Updated 7:49 p.m. ET, 5/5/2014
Washington (CNN) - Flooded rail lines. Plagues of pests and herbicide-resistant weeds. A rash of wildfires.
Those are some of the alarming predictions in an early draft of a White House climate change report set for release on Tuesday, part of President Barack Obama's broader second-term effort to help the nation prepare for the effects of warmer temperatures, rising sea levels, and more erratic weather.
"Climate change, once considered an issue for a distant future, has moved firmly into the present," a 2013 draft of the National Climate Assessment claimed, adding that since 2009 evidence for man-made climate change has "strengthened considerably."
"Americans are noticing changes all around them," the draft from 2013 said. "Summers are longer and hotter... Rain comes in heavier downpours."
That report, which has been open for comments and review since its debut last year, was prepared by the U.S. Global Change Research Program. It doesn't necessarily reflect exactly what the White House will present, but Obama and his administration have long said that effects of climate change are already affecting communities.

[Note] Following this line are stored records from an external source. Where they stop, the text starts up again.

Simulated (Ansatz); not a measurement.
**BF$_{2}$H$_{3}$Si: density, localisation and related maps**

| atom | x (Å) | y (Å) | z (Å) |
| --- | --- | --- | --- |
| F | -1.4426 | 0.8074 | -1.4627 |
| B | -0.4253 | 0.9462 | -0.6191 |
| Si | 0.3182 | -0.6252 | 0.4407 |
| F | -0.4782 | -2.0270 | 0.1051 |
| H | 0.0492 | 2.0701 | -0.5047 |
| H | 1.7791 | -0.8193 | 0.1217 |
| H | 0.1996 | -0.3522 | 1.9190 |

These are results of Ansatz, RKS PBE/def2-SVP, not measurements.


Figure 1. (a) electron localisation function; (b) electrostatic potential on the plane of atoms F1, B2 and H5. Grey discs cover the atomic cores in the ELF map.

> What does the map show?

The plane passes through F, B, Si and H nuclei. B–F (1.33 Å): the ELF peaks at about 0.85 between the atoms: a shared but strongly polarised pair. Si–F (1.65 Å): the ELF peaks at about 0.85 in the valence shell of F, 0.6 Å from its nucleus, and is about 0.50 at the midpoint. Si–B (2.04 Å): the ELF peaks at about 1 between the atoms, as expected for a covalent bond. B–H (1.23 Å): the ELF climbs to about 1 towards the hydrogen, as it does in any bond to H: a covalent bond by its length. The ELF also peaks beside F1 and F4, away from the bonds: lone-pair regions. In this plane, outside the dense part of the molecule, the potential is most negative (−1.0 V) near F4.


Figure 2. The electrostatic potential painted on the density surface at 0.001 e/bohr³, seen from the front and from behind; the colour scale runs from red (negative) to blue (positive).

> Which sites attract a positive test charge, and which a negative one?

The President will help mark the release of the updated National Climate Assessment by speaking with meteorologists about the report's findings, which his counselor John Podesta said Monday would offer "a huge amount of practical, usable knowledge" for communities as they cope with risks like longer dry spells and increased risk for wildfires.
"It begins to take the climate discussion down to a regional level, so it breaks the country apart, anticipates what's going to happen in each region," Podesta said. "That kind of information will help communities plan."
The draft report, hundreds of pages long, breaks the country down by region and identifies specific threats should climate change continue.
In the densely populated Northeast, flooded rail lines are named as a concern if sea levels rise. The plains could suffer pest and weed infestations should winters last longer. And more wildfires in the West could threaten agriculture and residential communities.
The week-long focus on climate change continues Wednesday when the White House convenes a summit focused on green building tactics. Later in the week, Obama will announce new solar power initiatives, Podesta said.
Obama has pledged to renew his efforts on climate change during his second term, including using executive actions that bypass Congress. He's introduced new regulations on truck emissions and created so-called "climate hubs" that help businesses prepare for the effects of climate change.
Obama and his administration are also approaching a decision on the Keystone XL pipeline, which would transport oil from Canada to the Gulf of Mexico. Environmental groups argue the project would contribute to climate change since it wouldn't help reduce the nation's dependence on fossil fuels.
Podesta, who advocated against approving the pipeline before he joined the Obama administration last year, has recused himself from internal discussions on the matter. He similarly declined to answer questions about the project on Tuesday.
But Podesta did say that the recent energy boom in the United States – powered by increased extractions of oil and natural gas through a controversial process known as "fracking" – could serve to reduce American dependence on fossil fuels.
"We think it's a practical and viable way to reduce emissions in the short run," Podesta said. "Obviously, there are environmental issues around the production of gas and oil. But, again, in the administration's view, those can be - those can be dealt with through the proper application of the best practices to produce that oil and gas."